In four minutes, four lives changed. At the Prairie Lakes Estate mobile home park, Kathy Nelson was caught in the middle of the EF3 twister.

“And then the electricity went out and I said ‘Colton, grab the dogs, get in the bathroom, get in the tub. Let’s close the door and let’s hope,’” said Kathy Nelson.

Eric Gavin died at the Prairie Lakes Estate mobile home park. Tammy and Kathy Nelson say he was a good neighbor.

“We had wood pillars going down the sides of the driveway to block it in and he’d come pull me out,” said Tammy Nelson.

Shasta Westeby lived a few trailers down from the Nelsons. The single mother was in town when the tornado hit and returned home to find her home destroyed.


“Hit my knees, balled, because I’m like, I was not finding my house. My house is gone,” Westaby recalled.

Westaby was a home daycare provider so when she lost her house, she lost her job as well.

“How am I going to tell my child we don’t have a home anymore? And yeah, it was tough. It was the hardest thing I’ve ever had to tell somebody,” Westaby told CBS 58.

Mick Howland rushed from home to home to shut off gas tanks and thwart an explosion. That’s when a tree fell on top of him.

“I don’t’ know how I got across there but I remember going over there and shutting off the tank. On the way back, I got hindered when a tree fell on me. The wind was still blowing 60 to 65 miles an hour. I could see the tornado still heading east,” Howland said.
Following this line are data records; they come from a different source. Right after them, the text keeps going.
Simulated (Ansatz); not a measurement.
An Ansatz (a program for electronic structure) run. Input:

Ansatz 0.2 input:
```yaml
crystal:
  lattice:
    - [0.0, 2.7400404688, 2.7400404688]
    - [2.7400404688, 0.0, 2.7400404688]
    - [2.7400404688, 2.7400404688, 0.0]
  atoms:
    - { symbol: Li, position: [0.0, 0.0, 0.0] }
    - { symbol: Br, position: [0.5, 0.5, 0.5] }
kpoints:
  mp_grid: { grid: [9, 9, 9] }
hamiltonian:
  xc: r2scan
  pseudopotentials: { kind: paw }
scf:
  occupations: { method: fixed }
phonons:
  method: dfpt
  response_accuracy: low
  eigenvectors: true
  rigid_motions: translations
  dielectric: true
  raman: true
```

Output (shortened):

Howland broke his back, hip, and skull in multiple places. He was bleeding internally when rescuers got to him. He believes he would have died if his dog weren’t with him.

“I had called them at five probably about 5:45, something like that. Didn’t get to me ‘til after dark and then they couldn’t find me. They found me because my dog was barking,” Howland said.